Solved – How to correctly model repeated-measures random effects in a linear mixed effects model

lme4-nlmemixed modelr

I have a mixed design data set where participants respond to each of three interventions and also report various demographics. The intervention is thus repeated-measures and each demographic measure is between-subjects.

I want to model this as a linear mixed effects model with random slopes and intercepts, but I can't figure out what the correct way to express that using the lme function is.

If we call the participant variable "n", the intervention "int", the dependent variable "effect", and use "sex" and "age" (categorical) as two of the demographic variables, then using R's lme function, I'm thinking one of the following should be correct:

model <- lme(effect ~ int* sex* age, random=~int|n, data=data, method="ML")

model <- lme(effect ~ int* sex* age, random=~int|n/int, data=data, method="ML")

I haven't been able to work out when to structure the random effects as nested and whether it makes any sense to have intervention on both sides of the bar as both a term in the random model and a grouping variable.

Best Answer

@Roland already answered your question in his comment, so my answer is likely redundant.

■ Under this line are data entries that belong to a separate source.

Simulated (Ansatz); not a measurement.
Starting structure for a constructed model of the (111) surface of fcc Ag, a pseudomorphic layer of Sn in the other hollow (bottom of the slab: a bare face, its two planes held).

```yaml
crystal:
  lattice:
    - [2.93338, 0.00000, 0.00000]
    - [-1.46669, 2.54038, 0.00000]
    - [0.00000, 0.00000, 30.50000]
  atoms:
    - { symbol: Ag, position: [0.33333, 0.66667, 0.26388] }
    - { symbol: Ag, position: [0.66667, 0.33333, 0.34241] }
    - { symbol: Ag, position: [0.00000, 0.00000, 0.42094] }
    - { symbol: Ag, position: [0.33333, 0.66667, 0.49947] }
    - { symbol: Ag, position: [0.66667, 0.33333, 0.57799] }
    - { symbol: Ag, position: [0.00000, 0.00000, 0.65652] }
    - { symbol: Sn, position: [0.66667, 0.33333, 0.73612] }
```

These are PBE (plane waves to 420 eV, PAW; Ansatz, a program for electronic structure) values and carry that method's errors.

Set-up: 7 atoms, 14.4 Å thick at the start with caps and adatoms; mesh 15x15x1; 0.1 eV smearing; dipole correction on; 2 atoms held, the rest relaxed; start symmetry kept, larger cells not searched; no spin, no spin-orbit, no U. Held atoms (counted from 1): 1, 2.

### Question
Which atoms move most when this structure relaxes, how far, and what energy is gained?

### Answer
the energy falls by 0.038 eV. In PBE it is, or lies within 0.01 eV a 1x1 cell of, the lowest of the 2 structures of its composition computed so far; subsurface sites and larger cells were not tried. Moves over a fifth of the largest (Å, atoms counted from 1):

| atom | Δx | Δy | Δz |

From what you describe about your study design, you have a single grouping variable: subject (or n per your notation). For each subject, you have multiple measurements of the response variable effect. If this variable can be assumed to be continuous, then you can indeed model it using a linear mixed effects model. Otherwise, you may need to use a generalized linear mixed effects model (e.g., Poisson mixed effects model for a count response variable).

Your intervention variable (int in your notation) is a categorical variable with 3 levels - presumably, these are the only levels you are interested in for your study, which justifies including this variable as a predictor variable in the fixed effects portion of your model, which is allowed to interact with the other two predictors (namely, sex and age): int * sex * age.

The only situation in which you would have treated int as a nested grouping factor - as in ~1|n/int - would have been if:

The three interventions in your study were a representative subset of a larger set of interventions which could not all be included in your study, and
The interventions assigned to any given subject were specific to that subject and were not used for any other subject. (If the same subset of interventions was used for all subjects, the grouping factors subject and intervention would be fully crossed.)

Even if conditions (1) and (2) listed above were satisfied for your study, you couldn't possibly have a syntax such as ~int|n/int in the random effects portion of your model. The correct syntax to have would be as ~variable|n/int where variable is such that its values change from one intervention to another within each subject.

One way to think of a grouping variable is as a 'container' for repeated observations of a response variable. In your case, the 'container' is the subject. Those repeated observations are 'grouped together' in the same container.

In addition to the response variable, you'll also have various predictor variables which you wish to relate to the response variable. The values of these predictor variables can be (i) the same for all grouped observations in the 'container' (e.g., sex) or (ii) different for different grouped observations in the 'container' (e.g., int).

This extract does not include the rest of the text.